Martin Dreibelbis
About Martin L. Dreibelbis
Independent director and current Chairman of the Board at Juniata Valley Financial Corp. (JUVF), age 71, serving on the Board since 1998 (≈27 years). Background includes three decades in petroleum industry operations and consulting, plus local government experience; designated independent under NASDAQ standards. He serves on multiple key Board committees (Audit; Personnel & Compensation; Nominating; Asset-Liability Management; Strategic Planning; Loan). Board policy separates the Chair and CEO roles, and he serves as independent Board Chair.
Past Roles
| Organization | Role | Tenure | Committees/Impact |
|---|---|---|---|
| Self-employed (Petroleum industry) | Consultant | 1992–2012 | Sector/operator perspective; risk and operating insights |
| Horning Oil Company | President | Through 1992 | General management; energy market exposure |
| Walker Township, Juniata County, PA | Township Supervisor | 2007–2024 | Public sector, community ties |
External Roles
| Organization | Role | Tenure | Notes |
|---|---|---|---|
| No other public company directorships disclosed | — | — | None reported in proxy |
Board Governance
| Body | Role | Chair? | 2024 Meetings | Independence requirement | Notes |
|---|---|---|---|---|---|
| Board of Directors | Chairman | Yes | 12 | Majority independent; Martin is independent | Policy separates Chair/CEO roles |
| Audit Committee | Member | No | 6 | All members independent; financial experts designated (Wagner, Sliver) | Monitors reporting, controls, auditor independence |
| Personnel & Compensation Committee | Member | No | 4 | All members independent | Oversees exec comp; approves equity grants |
| Nominating Committee | Member | No | 2 | All members independent | Director recruitment, qualifications, age policy |
| Asset Liability Management (ALCO) | Member | No | n/a | n/a | Risk oversight of balance sheet (bank-specific) |
| Strategic Planning | Member | No | n/a | n/a | Long-range planning |
| Loan Committee | Member | No | n/a | n/a | Directors rotate attendance with management |
- Independence and attendance: The Board determined he is independent; in 2024 no director attended fewer than 75% of Board and assigned committee meetings; policy expects attendance at the Annual Meeting and all directors attended in 2024.

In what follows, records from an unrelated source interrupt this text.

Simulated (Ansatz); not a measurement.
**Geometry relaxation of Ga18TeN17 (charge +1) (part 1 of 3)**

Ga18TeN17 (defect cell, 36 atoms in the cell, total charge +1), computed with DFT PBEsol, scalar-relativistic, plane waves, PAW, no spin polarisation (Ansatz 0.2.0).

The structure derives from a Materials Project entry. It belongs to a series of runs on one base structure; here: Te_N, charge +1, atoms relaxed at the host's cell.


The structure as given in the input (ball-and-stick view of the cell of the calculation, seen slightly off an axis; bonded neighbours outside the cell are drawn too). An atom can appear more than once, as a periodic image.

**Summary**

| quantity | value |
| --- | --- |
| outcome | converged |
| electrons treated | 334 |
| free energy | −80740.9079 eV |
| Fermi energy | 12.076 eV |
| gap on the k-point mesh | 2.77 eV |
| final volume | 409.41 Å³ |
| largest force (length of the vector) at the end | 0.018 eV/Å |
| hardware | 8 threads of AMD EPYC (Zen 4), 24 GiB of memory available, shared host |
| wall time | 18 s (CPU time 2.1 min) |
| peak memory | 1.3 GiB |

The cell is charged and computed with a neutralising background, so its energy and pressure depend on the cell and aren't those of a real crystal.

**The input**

Fixed Compensation (Non-Employee Director, 2024)
| Component | 2024 Amount ($) | Source/Notes |
|---|---|---|
| Fees Earned or Paid in Cash | 34,500 | Annual fee $20,400 plus meeting fees ($300/committee meeting; $400 if committee chair; Audit chair $500); Board Chairman receives +$500 per Board meeting |
| Stock Awards (Restricted Stock) | 1,396 | Director RSUs/RSAs; three-year cliff vest; dividends and voting rights during vest |
| Non-Qualified Deferred Comp. Earnings | 1,234 | Reflects director retirement/split-dollar plan accruals |
| All Other Compensation | 303 | Dividends on restricted stock |
| Total | 37,433 | Sum of components |
- Fee structure: Annual director fee $20,400 (for 10 regular meetings), plus $300 per committee/special meeting ($500 if Audit Committee chair; $400 if other committee chair); Chairman receives an additional $500 per Board meeting.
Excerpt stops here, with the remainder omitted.